Understanding why financial markets are caught in the grip of the kind of volatility that has seen moves of more than 8 percent in two days may have more to do with trading the trend than a radical shift in the economic growth outlook. And that might mean that selling pressure lingers longer than usual as the dust settles on a bruising 48-hour sell-off.
Several analysts and investors have flagged the part played by trend-following funds, known as "commodity trading advisors" (CTAs), in exacerbating last week's rush for the exit. Rather than look at fundamental analysis of a particular stock, these trading strategies are technical and designed to react to specific price moves and market direction. For every 10 percent drop in equity indexes, J.P.Morgan estimated CTAs and others might need to then cut some $100 billion in equities.
"In the current environment, these investors are selling equities and will negatively impact the market over the coming days and weeks," J.P.Morgan strategists, who say CTAs have about $350 billion of assets under management, wrote in a client note. Markets moving in lockstep also makes things harder for stock-pickers looking to exploit divergent performances. August saw record levels of so-called market correlation within European equities, according to S&P Dow Jones Indices research.
"Correlations have been far higher than average... There has been indiscriminate selling across all sectors," said James Helliwell, director at a trading academy set up by former Goldman Sachs banker and hedge-fund manager Lex van Dam. "It has been a clear concern for most market participants." Plenty of brokers and traders have pointed out the silver lining to this trend trading in recent days, namely buying opportunities in unfairly punished cash-rich, big-name stocks.
Morgan Stanley put out research on Tuesday saying European equities were set for double-digit growth rates over the next twelve months, even after their earnings growth expectations had been reset to zero. However, the wholesale trades muddy the exact timing for investors on when to "buy the dip", partly because of the crowded nature of a lot of popular trades. The sell-off saw cutbacks in exposure but no real change to overall core holdings, traders said.

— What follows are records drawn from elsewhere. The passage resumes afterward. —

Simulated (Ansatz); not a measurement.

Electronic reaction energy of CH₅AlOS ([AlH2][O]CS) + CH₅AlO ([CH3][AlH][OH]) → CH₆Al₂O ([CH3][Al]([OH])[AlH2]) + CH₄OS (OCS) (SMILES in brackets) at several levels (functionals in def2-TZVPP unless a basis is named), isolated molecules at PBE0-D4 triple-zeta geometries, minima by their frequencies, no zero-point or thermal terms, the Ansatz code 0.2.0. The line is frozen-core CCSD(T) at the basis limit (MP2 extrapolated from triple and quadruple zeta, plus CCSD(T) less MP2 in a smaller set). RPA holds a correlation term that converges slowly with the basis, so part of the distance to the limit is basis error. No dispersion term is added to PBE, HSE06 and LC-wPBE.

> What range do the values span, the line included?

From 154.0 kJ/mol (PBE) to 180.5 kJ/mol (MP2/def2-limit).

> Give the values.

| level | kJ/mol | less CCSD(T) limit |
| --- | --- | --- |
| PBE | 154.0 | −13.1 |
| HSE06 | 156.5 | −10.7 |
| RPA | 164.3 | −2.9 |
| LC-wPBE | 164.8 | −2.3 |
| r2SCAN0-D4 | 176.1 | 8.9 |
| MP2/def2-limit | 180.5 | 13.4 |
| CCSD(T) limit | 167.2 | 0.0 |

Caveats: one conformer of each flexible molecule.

"There is still a case for euro zone equities and there is still value... We haven't seen massive outflows," BNP Paribas equity and derivatives strategist Ankit Gheedia said. "People are still waiting for clarity, though... A slowdown in China, now it's happening, is not a surprise. The significance of the market move and the effect it's had ... is." So while bets are certainly mounting for a new round of dovish central-bank support, investors are waiting for the trigger rather than pulling it early - especially if the shake-out has more to go.